I tried another and got the same thing. I tried a third in this playlist, thinking this was some network error, but nothing worked. I switched to a different playlist and got a song to play, but when I went back to the Stevie Wonder one, it showed all the songs, but wouldn’t play.

I finally connected my phone and opened the playlist in Spotify only to see it was empty. Somehow the Spotify generated list was deleted and the app in the Tesla didn’t update to see the issue.

That got me thinking. I don’t have a lot of playlists, but I do sometimes follow and set up system playlists that I like. In the modern world where I’m sharing this data with others, I’m dependent that someone else doesn’t break things.

I looked around to see if I could export and import playlists, or copy them, but I didn’t see anything, so I decided to make my own backup. There are really only 5 or 6 of these I follow, so I created my own new playlist.

2022-01-13 17_03_56-John Mayer - All We Ever Do Is Say Goodbye

I renamed it to the band name, in this case, The Beatles. Next, I opened the Spotify list, selected the songs, and then dragged them over.

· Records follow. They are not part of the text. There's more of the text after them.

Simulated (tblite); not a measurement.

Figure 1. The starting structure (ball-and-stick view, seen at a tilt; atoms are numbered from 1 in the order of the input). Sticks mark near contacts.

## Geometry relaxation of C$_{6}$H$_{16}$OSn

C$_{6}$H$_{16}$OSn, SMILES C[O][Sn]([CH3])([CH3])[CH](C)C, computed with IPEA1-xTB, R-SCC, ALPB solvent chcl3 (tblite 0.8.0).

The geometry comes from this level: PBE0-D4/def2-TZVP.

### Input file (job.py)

2022-01-13 17_05_03-John Mayer - All We Ever Do Is Say Goodbye

I did this for the 5 or 6 “This is xxx” lists and then removed those Spotify ones from my list. If those get updated, I won’t know, but that’s not critical here. If I find something missing, or want to add something, I can. In fact, my “John Mayer” list now has “83”, which was missing from the Spotify list.

Another case where a quick manual task works well and likely is better than a lot of code work. Here, that would probably be a lot of research to find something that might not even exist.